Strolling down Oxford Street amidst LFW madness I happened to notice French Connection’s new advertising campaign and for some reason I just can’t get it out of my head since. The big bearded fella is etched on my mind and I just can’t work out why.
Up until quite recently I was working part-time at French Connection – not my finest moments I might add, I’m no longer cut out for the world of retail; too many rules and checklists ‘Hi, can I help you?’ ‘Are you ok there?’ ‘Are you shopping for a special occasion?’ No wonder people buy online these days, the computor doesn’t interrogate you as you browse.
I remember French Connection in the 90’s with their cocky advertising campaign and their abbreviation logo of such passable irreverence. It heightened a new sense of brand awareness that has since worn thinner than any hoodie ever could. ‘Fancy a FCUK’, ‘I don’t give a FCUK’ it was emblazoned all over peoples chests – it completely nailed the attitude of an era, but it sure was tacky in retrospect.
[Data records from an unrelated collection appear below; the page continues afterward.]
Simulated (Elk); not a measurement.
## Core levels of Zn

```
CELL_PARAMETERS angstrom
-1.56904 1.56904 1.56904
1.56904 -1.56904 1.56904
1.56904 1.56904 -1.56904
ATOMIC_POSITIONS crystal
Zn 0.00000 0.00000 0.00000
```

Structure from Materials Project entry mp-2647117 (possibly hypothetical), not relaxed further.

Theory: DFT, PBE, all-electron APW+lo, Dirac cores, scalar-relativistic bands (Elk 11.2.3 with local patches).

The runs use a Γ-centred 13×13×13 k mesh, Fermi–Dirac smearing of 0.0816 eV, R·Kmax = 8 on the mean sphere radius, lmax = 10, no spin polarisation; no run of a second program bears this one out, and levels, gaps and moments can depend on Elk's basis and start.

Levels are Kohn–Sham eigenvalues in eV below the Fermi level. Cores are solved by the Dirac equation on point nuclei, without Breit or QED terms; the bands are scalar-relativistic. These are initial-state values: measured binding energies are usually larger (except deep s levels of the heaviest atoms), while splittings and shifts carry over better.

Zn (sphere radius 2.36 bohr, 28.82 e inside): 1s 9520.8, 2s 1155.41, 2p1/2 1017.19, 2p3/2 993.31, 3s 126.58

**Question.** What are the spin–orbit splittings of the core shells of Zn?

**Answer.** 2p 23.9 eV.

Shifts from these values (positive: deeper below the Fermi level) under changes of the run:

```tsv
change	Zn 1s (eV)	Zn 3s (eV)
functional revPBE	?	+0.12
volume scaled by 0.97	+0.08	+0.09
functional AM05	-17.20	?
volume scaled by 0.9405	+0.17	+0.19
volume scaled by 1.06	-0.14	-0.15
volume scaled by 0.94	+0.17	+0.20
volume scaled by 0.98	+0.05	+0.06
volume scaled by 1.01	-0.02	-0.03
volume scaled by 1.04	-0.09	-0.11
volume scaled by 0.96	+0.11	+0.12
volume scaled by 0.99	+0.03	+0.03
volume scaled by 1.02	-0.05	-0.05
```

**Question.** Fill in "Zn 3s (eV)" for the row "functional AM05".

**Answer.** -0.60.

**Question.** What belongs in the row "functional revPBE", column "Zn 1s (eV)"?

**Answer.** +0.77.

French Connection rode on the smutty train for a while, the "accidental misspelling" was an enormous controversial success for several years. Menswear was huge, boys wearing their chat-up lines on their tees, but in 2004 the truth finally caught up with the company and their sales began to slow significantly, encouraging the company to finally drop the FCUK slogan from its advertising.
Thank FCUK for that.
The new campaign, directed by Richard Flintham and shot by the photography collective Blinkk is a 60-second collection of black and white TV ads highlighting the characteristics of men and women and are supported by a series of 20-second online films as well as print and outdoor campaign. In other words, just like the FCUK campaign it’s going to be hard to ignore.
The ads are simple, to the point, elegant, mature and confident. Smart but with a nice touch of humour. Stylish but un-pretentious. The brand have returned to the same advertising agency that created the tacky FCUK slogan and rumour has it they didn’t even need to pitch for it.
They are not perfect by any means, my flatmate actually hates the new campaign she thinks they look like they’ve been "created by middle-aged over-paid corporate suits with no sense of the French Connection brand, integrity or their customer" But she has been drinking since 6pm and is a little feisty at this moment in time. But in the realm of fashion they work as a half parody half supportive piece. In store the idea looks good and from a personal view they made me think positively about the brand for the first time in a decade. Plus the guy in the bunny ears is totally hot and well, that works for me.